Nobody else in the room notices or cares that Edith is hissing and snarling like a cat in a swimming pool, including the teacher. So Beau bumbles and blushes around the room, then sniffs himself to make sure he doesn't stink. At least unlike Bella, he doesn't pull his hair over his face.


"If I put this in a man-bun, people will think I'm hot!"

I kept my eyes down as I went to sit by her, confused and awkward, wondering what I could have done to earn the antagonistic glare she’d given me.

Funny how he doesn't assume that... maybe... just maybe... she's a nasty bitch.

He continues creeping on her throughout the class, even though she's made it VERY clear she's not interested. I'm not talking about a quick glance - he's describing her muscle development, her clothes, her skin, etc.


and her forearm flexed with surprisingly hard muscle beneath her pale skin.

Because GIRLS can't have hard muscle. They need to be skinnyfat like Bella!


I couldn’t help but notice how perfect that skin was. Not one freckle, not one scar.

Except that giant tattoo of a centipede on her face.

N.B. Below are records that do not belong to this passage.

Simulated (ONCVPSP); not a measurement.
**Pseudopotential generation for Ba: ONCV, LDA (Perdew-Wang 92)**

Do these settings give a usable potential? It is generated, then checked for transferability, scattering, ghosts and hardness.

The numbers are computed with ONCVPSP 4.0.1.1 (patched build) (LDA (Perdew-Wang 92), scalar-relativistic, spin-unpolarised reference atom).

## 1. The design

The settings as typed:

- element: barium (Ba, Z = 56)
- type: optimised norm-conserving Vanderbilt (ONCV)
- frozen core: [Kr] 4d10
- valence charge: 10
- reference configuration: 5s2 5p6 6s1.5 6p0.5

I couldn’t help but notice how perfect that skin was. Not one freckle, not one scar.

He wasn't nearly as slight as he'd looked next to his burly brother.

Yes, for a girl it's about how pretty and unmarred she is... and for a guy, it's that he's so strapping and muscular.


Was it because the day was finally ending, or because I was waiting for her tight fist to loosen?

PAY ATTENTION TO SOMETHING ELSE, YOU CREEPY FUCK.



He has LITERALLY not paid attention to anything except this girl throughout the entire class. He hasn't spoken a word to her! Somehow it's even creepier than when Bella did it.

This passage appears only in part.